Monday, September 12, 2005

Today's New York Times op-ed page contains five separate sets of questions various thinkers would want to ask Judge Roberts for his confirmation hearings. For your convenience, I shall link them:

Jean Edward Smith's first question is odd. It's a classic "We could all get along if we were all liberals" sort of thing. Otherwise all is cool.

Glenn Reynolds is OK. He seems to be the only Normal-American of the bunch. [Correction below.] He's a bit fixated on his pet ideas, but that's what's expected here, I think.

Ron Klain can't spell his own name. He also seems never to have heard of the word "abortion" (note the euphemism repeated in question one); not to be able to imagine that others may have different starting principles on what should be law (question two); to too-cutely try to avoid labels, even for others (question three); and not to recognize the difference between private and government actions (question four). The last question is just stupid. Clearly a Kool-aid drinker.

Whoa, another Normal-American! Dick Thornburgh has normal questions, as we tend to. It's the others that go nuts.

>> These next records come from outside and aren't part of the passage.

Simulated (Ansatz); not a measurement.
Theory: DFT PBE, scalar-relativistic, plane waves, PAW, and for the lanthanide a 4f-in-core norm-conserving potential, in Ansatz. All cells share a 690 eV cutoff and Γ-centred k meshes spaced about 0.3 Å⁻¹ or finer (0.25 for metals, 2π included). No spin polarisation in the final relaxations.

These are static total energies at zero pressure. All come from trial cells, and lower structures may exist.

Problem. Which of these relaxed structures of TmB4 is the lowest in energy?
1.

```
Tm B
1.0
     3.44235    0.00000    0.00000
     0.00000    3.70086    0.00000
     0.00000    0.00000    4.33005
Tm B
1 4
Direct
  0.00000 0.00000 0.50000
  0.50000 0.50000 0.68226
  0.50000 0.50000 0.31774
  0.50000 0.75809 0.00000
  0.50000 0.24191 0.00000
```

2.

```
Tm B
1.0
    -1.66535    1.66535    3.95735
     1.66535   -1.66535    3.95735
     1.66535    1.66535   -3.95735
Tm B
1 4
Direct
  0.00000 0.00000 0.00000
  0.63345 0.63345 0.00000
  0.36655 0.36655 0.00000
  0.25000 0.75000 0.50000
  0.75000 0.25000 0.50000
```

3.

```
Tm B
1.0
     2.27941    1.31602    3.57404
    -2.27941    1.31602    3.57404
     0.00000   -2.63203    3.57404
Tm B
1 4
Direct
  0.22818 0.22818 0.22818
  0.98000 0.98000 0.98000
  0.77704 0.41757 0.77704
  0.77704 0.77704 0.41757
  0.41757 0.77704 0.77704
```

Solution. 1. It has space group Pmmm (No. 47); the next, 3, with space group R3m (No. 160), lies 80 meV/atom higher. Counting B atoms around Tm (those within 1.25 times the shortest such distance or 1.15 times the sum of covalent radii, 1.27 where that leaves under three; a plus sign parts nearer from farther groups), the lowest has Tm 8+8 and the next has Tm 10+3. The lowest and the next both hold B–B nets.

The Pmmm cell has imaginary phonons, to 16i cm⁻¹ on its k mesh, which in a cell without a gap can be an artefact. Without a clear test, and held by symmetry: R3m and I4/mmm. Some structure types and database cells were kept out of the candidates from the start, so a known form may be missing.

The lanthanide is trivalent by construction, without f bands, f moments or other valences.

However, it's Kathleen Sullivan's contribution that's the most troubling. This is a famous law professor, author of casebooks (I think I used one), maybe even a justice herself one day? Question one is cool; two is out of the box (I'll give her the benefit of the doubt and assume she's sincere). Four is a bit of a Kool-aid question. Five tries for the ridiculous "The real activists are conservatives!" line. (See here.) But three is the worst:
3. Do you believe that the Constitution contains commitments to any rights or
structural principles that are not expressly set forth in the text? If there are
tacit structural principles, like federalism, must there also be unenumerated
rights, live privacy?
Tacit? The great professor thinks that federalism is "tacit" in the Constitution? Has she ever read the thing? That's the whole point of the document! The entire Article IV is about that! Has she ever seen or thought about the Tenth Amendment? Does it mean anything to her?

As to her cute close, ha ha ha. I'd agree privacy is "tacit," but like Mr. Klain, she obviously means abortion.

Oh, so only crazy racists and right-wingers are trying to exploit the tragedy. No mention that the left has done nothing but that since it happened.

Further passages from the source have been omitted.